But this time it is not a brute fact lodged in memory, the something that draws its power simply from having happened. It is instead something that is going to happen-we're going to die-and it draws its power from-well-how we feel about that. The problem is that we may not all feel the same way about our approaching death, as we cannot fail to do about Howie Snowden bleeding to death on the floor of the bomber in Catch 22. We cannot really imagine our death. On the other hand, try as we might, we cannot help imagining Snowden. It comes down to a question of authority, the authority of an author's claim on our imagination. There is less of it in Closing Time.
It reaches for such authority by reading into the passing of the World War II generation a paranoid apocalypse in the manner of Thomas Pynchon and Don DeLillo. Yossarian's life goes into and out of a kind of virtual reality involving a Dantesque underworld entered through the false back of a basement tool locker in the New York Port Authority Bus Terminal. Beneath this underworld runs an underground railroad meant to provide indefinite protection for the elite of the military/industrial/political complex chosen by triage to survive the coming nuclear holocaust. As catalyst for that holocaust we are given a mentally challenged president known to us only by his affectionate nickname, the Little Prick, who is enthralled by the video games that fill a room just off the Oval Office, especially the game called Triage which enables him eventually to trip the wire on the conclusive Big Bang.

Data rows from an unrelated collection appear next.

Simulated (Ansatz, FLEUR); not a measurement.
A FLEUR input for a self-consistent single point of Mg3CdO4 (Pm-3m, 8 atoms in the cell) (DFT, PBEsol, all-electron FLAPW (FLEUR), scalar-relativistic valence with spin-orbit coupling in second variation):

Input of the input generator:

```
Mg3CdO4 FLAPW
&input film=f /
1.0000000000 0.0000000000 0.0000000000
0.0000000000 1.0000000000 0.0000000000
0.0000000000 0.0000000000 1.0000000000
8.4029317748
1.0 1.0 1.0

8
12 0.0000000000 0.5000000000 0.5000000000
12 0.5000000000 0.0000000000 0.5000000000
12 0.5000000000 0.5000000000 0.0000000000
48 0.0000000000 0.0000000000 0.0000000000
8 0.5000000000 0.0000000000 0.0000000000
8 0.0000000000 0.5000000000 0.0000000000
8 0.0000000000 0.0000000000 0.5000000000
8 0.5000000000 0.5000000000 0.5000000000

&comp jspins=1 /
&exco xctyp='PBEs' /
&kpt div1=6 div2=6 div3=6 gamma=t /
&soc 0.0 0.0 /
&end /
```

Heller's underworld has some fetching attributes. It is managed by George C. Tilyou, the Coney Island entrepreneur who ran the Steeplechase amusement park before World War 1. Tilyou died before any of the novel's protagonists was born, but the remembered stories about him and his slowly sinking house with the family name on the front step qualify him as a jolly major domo of hell, a man whose love for his fellows sincerely expressed itself in fleecing them. Now, below the sub-sub-basement of the bus terminal, he rejoices in having taken it with him, for his house and eventually his whole amusement park sank down around him. Rockefeller and Morgan come by and panhandle miserably for his wealth, having learned too late that their more conventional philanthropy could not sanctify their plunder or secure their grasp on it.
Other aspects of Heller's grand scheme are less successful. Two characters from Catch 22, Milo Minderbinder and ex-Pfc. Wintergreen, are strawmen representatives of the military-industrial complex, peddling a nonexistent clone of the Stealth bomber to a succession of big-brass boobies with names like Colonel Pickering and Major Bowes. Much of this is the sort of thing that killed vaudeville and is now killing "Saturday Night Live."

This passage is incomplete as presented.